We define quality metadata as having the following characteristics of the “four Cs” — quality metadata is:
- Complete: has full coverage of the data/content it describes to accurately define, categorize, and label.
- Correct: metadata fields and values appropriately and consistently describe data
- Contextualized: provides meaningful information to describe and connect business knowledge
- Connected: metadata is continuously analyzed and connected through a graph to understand unique and business-focused relationships.
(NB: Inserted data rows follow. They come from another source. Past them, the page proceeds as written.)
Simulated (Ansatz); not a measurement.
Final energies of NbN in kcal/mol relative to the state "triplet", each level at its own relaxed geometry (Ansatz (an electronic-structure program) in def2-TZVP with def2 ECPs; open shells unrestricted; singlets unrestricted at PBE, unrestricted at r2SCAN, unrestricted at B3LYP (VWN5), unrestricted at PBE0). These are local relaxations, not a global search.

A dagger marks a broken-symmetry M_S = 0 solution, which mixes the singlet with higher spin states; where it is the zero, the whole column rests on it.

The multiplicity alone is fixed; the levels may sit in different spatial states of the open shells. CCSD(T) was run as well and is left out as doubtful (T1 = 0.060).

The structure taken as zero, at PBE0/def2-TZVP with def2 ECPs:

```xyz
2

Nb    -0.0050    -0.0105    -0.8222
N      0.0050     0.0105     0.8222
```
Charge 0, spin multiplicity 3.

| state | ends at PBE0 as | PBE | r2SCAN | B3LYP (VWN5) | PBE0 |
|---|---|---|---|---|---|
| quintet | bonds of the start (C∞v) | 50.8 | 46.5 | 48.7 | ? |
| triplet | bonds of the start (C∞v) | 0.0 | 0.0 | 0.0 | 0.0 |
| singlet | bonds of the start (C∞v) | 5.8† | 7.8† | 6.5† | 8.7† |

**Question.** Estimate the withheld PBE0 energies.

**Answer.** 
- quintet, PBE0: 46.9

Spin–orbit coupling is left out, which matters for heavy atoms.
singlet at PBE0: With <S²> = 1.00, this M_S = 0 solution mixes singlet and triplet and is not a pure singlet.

As a result, the modern data stack needs an approach to intuitively deliver and connect metadata to handle the dynamism and size of big data. A starting point for that is by having a strategy for cataloging and understanding enterprise data and leveraging active metadata as a fabric or abstraction layer to connect data without the need to move the physical location of the underlying data (a data fabric architecture). An enterprise data catalog is one foundational component of the solution and the pillar for a forward looking data strategy. Organizations with the need and use cases for higher flexibility and quality of aggregation of contextual metadata are bringing in data catalogs powered by graphs to properly integrate knowledge and data across the organization whereas traditional data catalogs are lacking flexibility to support new types of data sources as data continues to grow.
Knowledge Graphs
A knowledge graph, a model for applying business context (semantics) and capturing relationships between your data and content, allows organizations to create a machine-readable version of their collective institutional knowledge. Knowledge graphs serve as an abstraction layer that aggregates data that is heavily dependent on context, connectivity and relationships – in the way people think about and describe data – even if it is siloed and in diverse formats. There are a few ways a knowledge graph helps support digital transformation and data management capabilities:
- Applying organizational context and knowledge to data;
- Providing the link across siloed and diverse data and content through federated and virtualized access to data and a persistent graph database storage that stores detailed metadata and relationships together with data;
- Delivering explainable AI solutions by providing machine learning (ML) with the context, knowledge, and understanding it needs to deliver trustworthy and predictable recommendations; and
- Optimizing data governance throughout the lifecycle by serving as a flexible architecture to provide the flexibility to model changes in data over time and thus help with data lineage, data mapping and data quality through the analysis of network effects.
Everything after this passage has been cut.